Heresy

13 06 2008

I will be posting items that are laden with my own thinking under the category of heresy. I do this for three reasons. First, I elect to not refer to someone else’s ideas or thoughts as heresy. Second, I want to make it perfectly clear here that I do not claim to have all the right answers. And finally, lately I’ve noticed that many people that inspire me are called heretics, so I must be one also. Rob Bell is accused of not beating people over the head with the cross. Brennan Manning is referred to as a universalist. Shane Claiborne is referred to as one of the emergent “wolves in sheeps clothing” and Donald Miller is more concerned with “feelings” than “the truth.” 

What inspires me about these people is that they lay down their traditions for the sake of love. Peter Rollins refers to this at the “prejudice of love”. Another one of my heroes also laid down his traditions for the sake of love.

When consistently confronted by the Pharisees (the religious leaders of his day) with the law, Jesus refused to act in a non-loving manner for the sake of tradition. On one occasion, when it says the Pharisees were looking to accuse Jesus, there was a man before him with a shriveled hand. Now this happened on the sabbath, and healing or doing any work on the sabbath was unlawful. Jesus chose to heal the man and announced to them “what is lawful on the sabbath, to do good or to do evil, to save life or to kill.” 

Another time, there was a man who had been blind from birth. Jesus took some mud and gave him sight. When the Pharisees saw the man and heard what happened, instead of celebrating with him they told him “this man (that healed you) is not from God, he does not keep a sabbath.  

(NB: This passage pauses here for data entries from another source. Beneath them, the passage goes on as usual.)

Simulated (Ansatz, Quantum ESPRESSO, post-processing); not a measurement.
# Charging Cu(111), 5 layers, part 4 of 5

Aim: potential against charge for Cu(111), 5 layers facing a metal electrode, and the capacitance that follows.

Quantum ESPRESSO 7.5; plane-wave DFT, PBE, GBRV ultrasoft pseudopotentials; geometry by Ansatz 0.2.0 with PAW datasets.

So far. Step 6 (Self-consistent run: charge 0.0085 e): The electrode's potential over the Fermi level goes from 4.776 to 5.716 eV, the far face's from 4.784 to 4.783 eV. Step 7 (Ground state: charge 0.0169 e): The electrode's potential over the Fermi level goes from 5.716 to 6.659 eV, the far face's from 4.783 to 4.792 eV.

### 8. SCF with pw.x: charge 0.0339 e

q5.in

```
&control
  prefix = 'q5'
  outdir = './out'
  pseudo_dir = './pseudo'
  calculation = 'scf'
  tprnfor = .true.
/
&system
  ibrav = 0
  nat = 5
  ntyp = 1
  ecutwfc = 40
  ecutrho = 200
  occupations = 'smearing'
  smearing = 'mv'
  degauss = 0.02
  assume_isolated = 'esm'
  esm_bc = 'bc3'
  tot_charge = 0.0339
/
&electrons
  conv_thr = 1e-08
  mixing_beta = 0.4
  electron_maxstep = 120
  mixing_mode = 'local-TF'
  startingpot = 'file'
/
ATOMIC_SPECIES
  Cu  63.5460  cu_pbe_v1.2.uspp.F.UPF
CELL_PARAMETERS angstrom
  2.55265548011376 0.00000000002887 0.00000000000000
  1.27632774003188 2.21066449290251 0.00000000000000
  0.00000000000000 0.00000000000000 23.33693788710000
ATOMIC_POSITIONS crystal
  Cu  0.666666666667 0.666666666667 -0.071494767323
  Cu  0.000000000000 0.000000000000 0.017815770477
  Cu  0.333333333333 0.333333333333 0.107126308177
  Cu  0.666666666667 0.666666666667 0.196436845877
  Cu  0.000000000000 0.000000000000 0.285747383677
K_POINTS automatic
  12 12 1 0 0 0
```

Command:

Yet another time, Jesus was in the synagogue teaching a group when the Pharisees threw a women caught in adultery in front of him. They questioned him stating that “In the Law, Moses commanded us to stone such women. Now what do you say?” Rather, than affirming that tradition he answered, “If any one of you is without sin, let him be the first to throw a stone at her.” 

He even says in the sermon on the mount “Therefore, if you are offering your gift at the altar and there remember that your brother has something against you, leave your gift there in front of the altar. First go and be reconciled to your brother; then come and offer your gift.” At the very place of sacrament, love and reconcilation are more important than religious tradition.

My pastor Matt recently said on the subject that “God gave away his God-ness for the God-less.” This is the most radical expression of Jesus putting on love as the ultimate form of orthodoxy and being the measure by which we are called to make decisions. This idea is found in Phillipians 2 –  ”Jesus, being the very nature God, did not consider equality with God something to be grasped, but made himself nothing.”

May we all be reminded that the most orthodox view we can hold is that we are to love God and each other.